My prediction?  None of the above will matter and people everywhere will have to live with a permanent new mortal threat vector in their lives.  My hope?  Once these systems are routinely countered then we'll find a way to discourage or prevent their widespread use in the first place.

I think the major flaw here is that somehow we can “routinely counter” unmanned systems to the point that their utility comes into question and therefore the moral ethical “rightness” can hold sway.  Like other disruptive technologies unmanned will go far and wide (already has) and likely remain a competitive space for decades, if not centuries.  There is no “whelp that was unpleasant” followed by “now we can go back to the way things were”.  It does not apply to military application nor regulation.  
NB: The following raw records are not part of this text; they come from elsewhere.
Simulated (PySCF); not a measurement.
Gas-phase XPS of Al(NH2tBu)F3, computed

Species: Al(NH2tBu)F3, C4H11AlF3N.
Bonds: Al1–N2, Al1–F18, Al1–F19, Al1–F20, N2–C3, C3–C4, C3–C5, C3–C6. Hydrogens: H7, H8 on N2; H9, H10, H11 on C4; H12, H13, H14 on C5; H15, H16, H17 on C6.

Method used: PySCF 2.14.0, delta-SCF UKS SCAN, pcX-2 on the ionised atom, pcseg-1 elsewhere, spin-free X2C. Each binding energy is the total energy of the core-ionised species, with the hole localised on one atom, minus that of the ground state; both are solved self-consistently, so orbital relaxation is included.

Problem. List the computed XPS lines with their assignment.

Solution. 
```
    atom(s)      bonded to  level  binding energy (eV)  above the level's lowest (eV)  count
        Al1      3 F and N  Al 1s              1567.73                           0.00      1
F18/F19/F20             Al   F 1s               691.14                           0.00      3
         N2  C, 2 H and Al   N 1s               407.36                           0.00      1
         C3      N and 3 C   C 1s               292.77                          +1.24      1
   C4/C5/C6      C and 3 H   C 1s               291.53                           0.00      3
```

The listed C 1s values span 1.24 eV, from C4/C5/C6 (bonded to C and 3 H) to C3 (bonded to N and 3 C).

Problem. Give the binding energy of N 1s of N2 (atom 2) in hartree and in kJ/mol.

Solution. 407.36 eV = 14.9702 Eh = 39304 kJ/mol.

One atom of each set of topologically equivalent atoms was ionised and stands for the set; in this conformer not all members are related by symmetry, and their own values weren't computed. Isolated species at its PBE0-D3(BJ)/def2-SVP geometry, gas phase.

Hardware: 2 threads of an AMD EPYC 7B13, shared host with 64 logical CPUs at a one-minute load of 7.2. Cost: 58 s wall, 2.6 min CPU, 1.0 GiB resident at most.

We cannot unsee or unknow what has already happened.  There is no magic wands to make it all go away.  Even unmanned counters will remain a highly competitive space where arms races to counter-counters will occur all the time.  Hoping that unmanned weapons will somehow disappear is like hoping bullets disappear because we invented body armor.

This paradigm shift has been decades in the making.  This war has only demonstrated that it has arrived.  We will likely try to regulate - hell we try to regulate every new weapons technology, but like air power, cyber and space the punchline is inevitable.  So what?  Dive into the game and be better and faster than opponents.  Blunt the effects and understand what unmanned superiority means.  Shape future battlefields now through rapid smart adoption.  Not military cultural conservatism or pinning hopes on the “better angels”.  We are in a new age of warfare, there is no getting past that.  All that remains is how well we can navigate this new reality.